Swing to the left by @BloggersRUs

Swing to the left

by Tom Sullivan

Political dynasties are not unheard of. The U.S. presidency went from Adams to Adams and from Bush to Bush. It could go from Clinton to Clinton next fall. On the other hand, Jeb! might be a Bush too far.

Yesterday, Canada went from Trudeau to Trudeau in a swing to the left:

Canadians voted for a sharp change in their government Monday, resoundingly ending Conservative Stephen Harper’s attempt to shift the nation to the right and returning a legendary name for liberals, Trudeau, to the prime minister’s office.

Justin Trudeau, the son of late Prime Minister Pierre Trudeau, became Canada’s new prime minister after his Liberal Party won a majority of Parliament’s 338 seats. Trudeau’s Liberals had been favored to win the most seats, but few expected the final margin of victory.

Well, that's promising, and perhaps catching. Maybe that's why Scott Walker proposed building a wall on our northern border.

"I didn't make history tonight, you did," Trudeau told supporters. Stephen Harper stepped down as head of the Conservatives:

The tone was set by an early Conservative attack ad that claimed Trudeau wasn't ready to be the country's next prime minister and took aim at his looks with the comment, "Nice hair, though."

"What Trudeau did was surprise the field, and he stiffened the spine of a lot of liberals who were wavering," said Nelson Wiseman, a political scientist at the University of Toronto.

Trudeau also touted a path for Canada that he said was more ambitious than his opponents'. His slogan "Real Change" echoes Barack Obama's successful "Hope and Change," and Trudeau admires how, in his view, Obama transformed grassroots democracy.

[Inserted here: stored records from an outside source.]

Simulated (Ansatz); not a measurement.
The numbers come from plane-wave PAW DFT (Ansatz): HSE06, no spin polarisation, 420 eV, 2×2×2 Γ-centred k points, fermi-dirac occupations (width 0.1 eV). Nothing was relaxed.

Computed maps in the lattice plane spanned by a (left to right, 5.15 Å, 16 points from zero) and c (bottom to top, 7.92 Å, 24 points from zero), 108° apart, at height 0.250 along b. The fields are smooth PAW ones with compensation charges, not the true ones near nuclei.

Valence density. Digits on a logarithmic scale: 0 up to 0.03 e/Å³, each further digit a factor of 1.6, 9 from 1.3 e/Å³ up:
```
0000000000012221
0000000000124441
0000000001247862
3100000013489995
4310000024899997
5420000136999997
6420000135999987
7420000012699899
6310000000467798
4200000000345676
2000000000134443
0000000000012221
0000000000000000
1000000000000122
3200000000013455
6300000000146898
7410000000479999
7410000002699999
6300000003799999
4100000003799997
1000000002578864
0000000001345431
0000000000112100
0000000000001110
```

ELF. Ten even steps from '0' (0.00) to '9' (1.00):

What, no nastiness and xenophobia?

In his victory speech, Trudeau said the Liberal Party won because it put forward an optimistic message. "This is what positive politics can do," he told supporters. "We beat cynicism with hard work. We beat negative, divisive politics with a positive vision that brings Canadians together. Most of all we defeated the idea that Canadians should be satisfied with less."

Hmm. "America shouldn't be satisfied with less" doesn't exactly sing as a 2016 campaign slogan, but it's got the sentiment about right.